[PATCH][X86] Fix assertion failure caused by a wrong folding of vector shifts by immediate count (regression introduced by my r198113).

Mon Jan 13 08:24:46 PST 2014

Hi,

This patch fixes an assertion failure caused by the algorithm
introduced by my r198113. Revision 198113 introduced an algorithm that
tries to fold a vector shift by immediate count into a build_vector if
the input vector to the shift is a known vector of constants.

However, the algorithm only works under the assumption that the input
vector type and the shift type are exactly the same.
This patch conservatively disables the folding of the vector shift by
immediate count if the input vector type and the shift valuetype are
not the same.

Thanks to Patrik Hägglund H for providing the test case.

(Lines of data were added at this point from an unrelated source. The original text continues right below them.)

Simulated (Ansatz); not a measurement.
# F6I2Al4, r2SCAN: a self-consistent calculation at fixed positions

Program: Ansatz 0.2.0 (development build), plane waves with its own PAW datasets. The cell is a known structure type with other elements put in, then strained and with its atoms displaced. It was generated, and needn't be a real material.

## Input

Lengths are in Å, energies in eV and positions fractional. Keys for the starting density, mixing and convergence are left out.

Please let me know if ok to submit.

Thanks,
Andrea Di Biagio
SN Systems - Sony Computer Entertainment Group
-------------- next part --------------
Index: test/CodeGen/X86/vshift-6.ll
===================================================================

--- test/CodeGen/X86/vshift-6.ll	(revision 0)
+++ test/CodeGen/X86/vshift-6.ll	(revision 0)
@@ -0,0 +1,36 @@
+; RUN: llc < %s -mcpu=corei7 -march=x86-64 -mattr=+sse2  | FileCheck %s
+
+; This test makes sure that the compiler does not crash with an
+; assertion failure when trying to fold a vector shift left
+; by immediate count if the type of the input vector is different
+; to the result type.
+;
+; This happens for example when lowering a shift left of a MVT::v16i8 vector.
+; This is custom lowered into the following sequence:
+;     count << 5
+;     A =  VSHLI(MVT::v8i16, r & (char16)15, 4)
+;     B = BITCAST MVT::v16i8, A
+;     VSELECT(r, B, count);
+;     count += count
+;     C = VSHLI(MVT::v8i16, r & (char16)63, 2)
+;     D = BITCAST MVT::v16i8, C
+;     r = VSELECT(r, C, count);
+;     count += count
+;     VSELECT(r, r+r, count);
+;     count = count << 5;
+;
+; Where 'r' is a vector of type MVT::v16i8, and
+; 'count' is the vector shift count.
+
+define <16 x i8> @do_not_crash(i8*, i32*, i64*, i32, i64, i8) {
+entry:
+  store i8 %5, i8* %0
+  %L5 = load i8* %0
+  %I8 = insertelement <16 x i8> <i8 -1, i8 -1, i8 -1, i8 -1, i8 -1, i8 -1, i8 -1, i8 -1, i8 -1, i8 -1, i8 -1, i8 -1, i8 -1, i8 -1, i8 -1, i8 -1>, i8 %L5, i32 7
+  %B51 = shl <16 x i8> <i8 -1, i8 -1, i8 -1, i8 -1, i8 -1, i8 -1, i8 -1, i8 -1, i8 -1, i8 -1, i8 -1, i8 -1, i8 -1, i8 -1, i8 -1, i8 -1>, %I8
+  ret <16 x i8> %B51
+}
+
+; CHECK-LABEL: do_not_crash
+; CHECK: ret
+
Index: lib/Target/X86/X86ISelLowering.cpp
===================================================================
--- lib/Target/X86/X86ISelLowering.cpp	(revision 199114)
+++ lib/Target/X86/X86ISelLowering.cpp	(working copy)
@@ -11118,8 +11118,9 @@
          && "Unknown target vector shift-by-constant node");
 
   // Fold this packed vector shift into a build vector if SrcOp is a
-  // vector of ConstantSDNodes or UNDEFs.
-  if (ISD::isBuildVectorOfConstantSDNodes(SrcOp.getNode())) {
+  // vector of Constants or UNDEFs, and SrcOp valuetype is the same as VT.
+  if (VT == SrcOp.getSimpleValueType() &&
+      ISD::isBuildVectorOfConstantSDNodes(SrcOp.getNode())) {
     SmallVector<SDValue, 8> Elts;
     unsigned NumElts = SrcOp->getNumOperands();
     ConstantSDNode *ND;